Kubernetes Checkpointing — A Definitive Guide!

Ensuring Reliable and Efficient Workloads in Your Cluster!

Published in

FAUN — Developer Community 🐾

9 min readApr 22, 2023

Checkpointing is a technique for ensuring that applications can recover from failures & maintain their state. It captures the state of a running process, including its memory, file descriptors, & other metadata. This information is stored as a checkpoint, which can later be used to resume the process from the same point in time, allowing for seamless recovery from failures or migration between hosts.

Kubernetes brought in the support for Checkpointing in it’s 1.25 release as an alpha feature. In this post, we’ll explore the concept of Kubernetes checkpointing, its benefits, & how you can leverage it to improve your application’s fault tolerance.

CRIU — at a glance!

To implement Kubernetes checkpointing, you’ll need to use a container runtime that supports CRIU (Checkpoint/Restore in Userspace).

CRIU tool, in it’s simple terms, helps in taking a snapshot of a program while it’s running & then being able to resume it later, just like you might pause and resume a video or a video game.
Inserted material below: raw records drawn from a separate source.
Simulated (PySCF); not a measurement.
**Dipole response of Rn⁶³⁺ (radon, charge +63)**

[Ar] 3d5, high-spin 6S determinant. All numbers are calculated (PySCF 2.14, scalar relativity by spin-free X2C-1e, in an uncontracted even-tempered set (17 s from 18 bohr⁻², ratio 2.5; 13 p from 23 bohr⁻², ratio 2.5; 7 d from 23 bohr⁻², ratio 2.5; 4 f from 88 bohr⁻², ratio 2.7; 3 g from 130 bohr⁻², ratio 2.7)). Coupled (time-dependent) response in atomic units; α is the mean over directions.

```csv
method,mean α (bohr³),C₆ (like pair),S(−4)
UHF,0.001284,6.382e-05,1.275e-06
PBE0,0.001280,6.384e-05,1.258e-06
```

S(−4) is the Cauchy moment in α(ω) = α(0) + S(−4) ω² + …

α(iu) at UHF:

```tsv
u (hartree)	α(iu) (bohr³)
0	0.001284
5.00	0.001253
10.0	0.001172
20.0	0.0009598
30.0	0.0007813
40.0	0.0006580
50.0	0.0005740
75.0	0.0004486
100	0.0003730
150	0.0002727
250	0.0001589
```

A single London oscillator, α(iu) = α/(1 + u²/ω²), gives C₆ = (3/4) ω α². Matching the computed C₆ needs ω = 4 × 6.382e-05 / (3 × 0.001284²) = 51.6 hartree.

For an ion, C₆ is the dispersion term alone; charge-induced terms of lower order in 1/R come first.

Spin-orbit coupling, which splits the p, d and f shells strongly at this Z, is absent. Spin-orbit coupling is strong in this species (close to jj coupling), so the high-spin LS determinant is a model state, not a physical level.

CRIU checkpoint high level workflow

Freeze the process - CRIU temporarily stops the target process to ensure a consistent snapshot. Using the PTRACE interface CRIU takes control over the process (CRIU actually always operates on a process tree; one process and all its child processes) and pauses that process.
Collect process information - In the next step, code is injected via PTRACE in the paused process. CRIU calls this code parasite-code. The parasite-code then runs from within the process’s address space and can access and dump/save/checkpoint the memory content of the process. CRIU gathers information about the process, such as its process ID (PID), parent process ID (PPID), process group ID (PGID), and other metadata.
Save memory - CRIU scans the process’s memory regions and saves them in the checkpoint image. It can also save memory in an incremental manner to reduce the checkpoint size, by tracking memory changes since the last checkpoint.
Save file descriptors - CRIU collects information about open file descriptors, such as files, pipes, and sockets, and saves them to the checkpoint image.
Save process hierarchy — If the process has child processes or threads, CRIU saves information about their state, hierarchy, and relationships.
Save CPU state - CRIU saves the CPU state, including registers and instruction pointers, allowing the process to resume execution from the same point upon restoration.
Save other resources - CRIU captures additional resources associated with the process, such as timers, signals, and process credentials.
Unfreeze the process - Once the checkpoint is complete, CRIU resumes the process by sending a CONT signal, allowing it to continue running.

CRIU restore high level workflow

Preparation - CRIU first sets up the environment for restoring the process. This includes creating a new process with a unique process ID (PID) and setting up resources such as namespaces and file descriptors.
Memory restoration - The saved memory snapshot is mapped back into the new process’s memory space. This includes restoring memory regions, shared memory, and any other memory-related data.
File descriptors - The file descriptors that were open during the checkpoint are restored. This includes regular files, pipes, sockets, and other types of file descriptors.
Process hierarchy - If the check-pointed process had any child processes or threads, CRIU recreates them and restores their state.
CPU state - CRIU restores the CPU state, including registers and instruction pointers, so the process can continue executing from the point it was check-pointed.
Other resources - Additional resources such as timers, signals, and process credentials are restored to match the state at the time of the checkpoint.
Finalising - After all the resources are restored, CRIU unblocks the process, allowing it to continue running from where it left off.

CRIU with Docker

Docker has experimental support for CRIU (Checkpoint/Restore in Userspace), allowing you to checkpoint and restore running containers. So, it is required one to enable Docker experimental features to use it.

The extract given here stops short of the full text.